Spain's acting Prime Minister, Mariano Rajoy, still stands tantalisingly close to a new term in power, after nine months of political stalemate and two inconclusive elections.
His conservative Popular Party (PP) won both elections but fell short of a clear majority - and he will most likely fail to get enough parliamentary support in a confidence vote this week.
He came to power in 2011 and steered Spain back from the brink of economic meltdown with harsh doses of austerity. But unemployment remained stubbornly high and the PP got mired in a corruption scandal.
The uncompromising Mr Rajoy this month broke his habit of remaining motionless, signing a 150-point political pact with the centrist, anti-corruption Ciudadanos (Citizens) party.
Yet he still needs the second-largest party in Congress, the Socialists (PSOE), to abstain in the confidence vote, in order to win a simple majority.
Christmas but no cheer?
So instead of a political coronation it looks set to be a humiliation, as the PSOE said it would vote against him.
That could deepen the sense of political pantomime, setting up a Christmas Day general election for an unenthusiastic electorate, because of the parliamentary calendar.
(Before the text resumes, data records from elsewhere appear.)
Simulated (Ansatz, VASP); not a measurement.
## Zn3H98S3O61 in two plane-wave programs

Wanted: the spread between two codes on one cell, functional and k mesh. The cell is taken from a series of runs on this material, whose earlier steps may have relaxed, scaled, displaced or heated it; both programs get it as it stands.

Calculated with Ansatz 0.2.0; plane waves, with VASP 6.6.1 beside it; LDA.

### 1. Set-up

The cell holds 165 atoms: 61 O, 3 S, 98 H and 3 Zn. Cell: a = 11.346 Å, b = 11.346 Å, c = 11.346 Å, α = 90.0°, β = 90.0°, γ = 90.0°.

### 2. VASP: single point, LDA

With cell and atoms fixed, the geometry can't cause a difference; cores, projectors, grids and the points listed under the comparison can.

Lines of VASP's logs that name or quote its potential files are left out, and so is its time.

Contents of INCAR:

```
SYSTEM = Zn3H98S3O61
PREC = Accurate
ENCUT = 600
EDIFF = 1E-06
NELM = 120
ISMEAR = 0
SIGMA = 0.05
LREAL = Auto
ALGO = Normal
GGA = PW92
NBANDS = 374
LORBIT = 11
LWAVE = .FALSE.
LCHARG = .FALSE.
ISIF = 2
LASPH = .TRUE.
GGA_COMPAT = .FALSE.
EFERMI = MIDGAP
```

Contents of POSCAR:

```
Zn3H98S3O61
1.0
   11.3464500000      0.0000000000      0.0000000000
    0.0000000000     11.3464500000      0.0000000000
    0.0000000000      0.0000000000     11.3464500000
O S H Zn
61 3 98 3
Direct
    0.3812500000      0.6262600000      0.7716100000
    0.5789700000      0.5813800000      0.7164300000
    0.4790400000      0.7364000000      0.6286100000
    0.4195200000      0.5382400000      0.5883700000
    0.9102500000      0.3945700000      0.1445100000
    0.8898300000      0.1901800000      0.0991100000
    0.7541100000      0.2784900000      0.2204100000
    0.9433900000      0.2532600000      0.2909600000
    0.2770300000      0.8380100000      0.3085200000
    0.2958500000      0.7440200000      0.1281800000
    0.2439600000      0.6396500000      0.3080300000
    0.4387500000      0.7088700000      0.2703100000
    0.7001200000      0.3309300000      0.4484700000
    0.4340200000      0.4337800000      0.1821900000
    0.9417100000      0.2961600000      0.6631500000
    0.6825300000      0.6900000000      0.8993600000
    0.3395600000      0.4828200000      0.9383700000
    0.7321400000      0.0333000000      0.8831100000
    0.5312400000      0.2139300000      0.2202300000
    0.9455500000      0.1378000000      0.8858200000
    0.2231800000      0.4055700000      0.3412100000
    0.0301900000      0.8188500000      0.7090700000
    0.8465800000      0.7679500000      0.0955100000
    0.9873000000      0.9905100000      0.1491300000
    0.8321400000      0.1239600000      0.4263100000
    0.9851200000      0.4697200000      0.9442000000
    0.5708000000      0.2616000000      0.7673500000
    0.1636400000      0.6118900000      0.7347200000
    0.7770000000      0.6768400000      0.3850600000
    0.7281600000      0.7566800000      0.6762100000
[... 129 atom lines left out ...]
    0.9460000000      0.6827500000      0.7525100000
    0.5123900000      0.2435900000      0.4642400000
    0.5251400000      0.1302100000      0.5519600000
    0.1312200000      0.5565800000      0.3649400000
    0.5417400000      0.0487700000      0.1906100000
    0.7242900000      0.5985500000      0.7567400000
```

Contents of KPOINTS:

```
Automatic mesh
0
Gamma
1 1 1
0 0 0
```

Congress Speaker Ana Pastor, a former PP minister, fixed 31 August as the date for the confidence vote - and so set the clock ticking towards that most unwanted Christmas gift, whether by accident or Machiavellian design.
- 31 August - Mr Rajoy faces a first confidence vote, needing an absolute majority of at least 176 seats in Congress
- Mr Rajoy is expected to be backed by 170 MPs: the sum of his own PP (137), Ciudadanos (32) and the single Canary Islands Coalition representative (all the other parties say they will vote against him)
- 2 September - Mr Rajoy could become prime minister in a second vote, in which a simple majority would suffice (i.e. fewer than 176 seats). But for that to happen, one or more other parties would have to abstain, and so far none has said it will do so.
Unsurprisingly, many Spaniards are increasingly frustrated by the political impasse.
Ana Arriero, a 38-year-old architect from Madrid, says she is "absolutely fed up with political strategies which, far from trying to unblock the situation and create a government, seek personal gain".
The absence of a fully-fledged government is also threatening Spain's budding economic recovery which has chipped away at unemployment, now down to 20%, after hitting 27% in 2013.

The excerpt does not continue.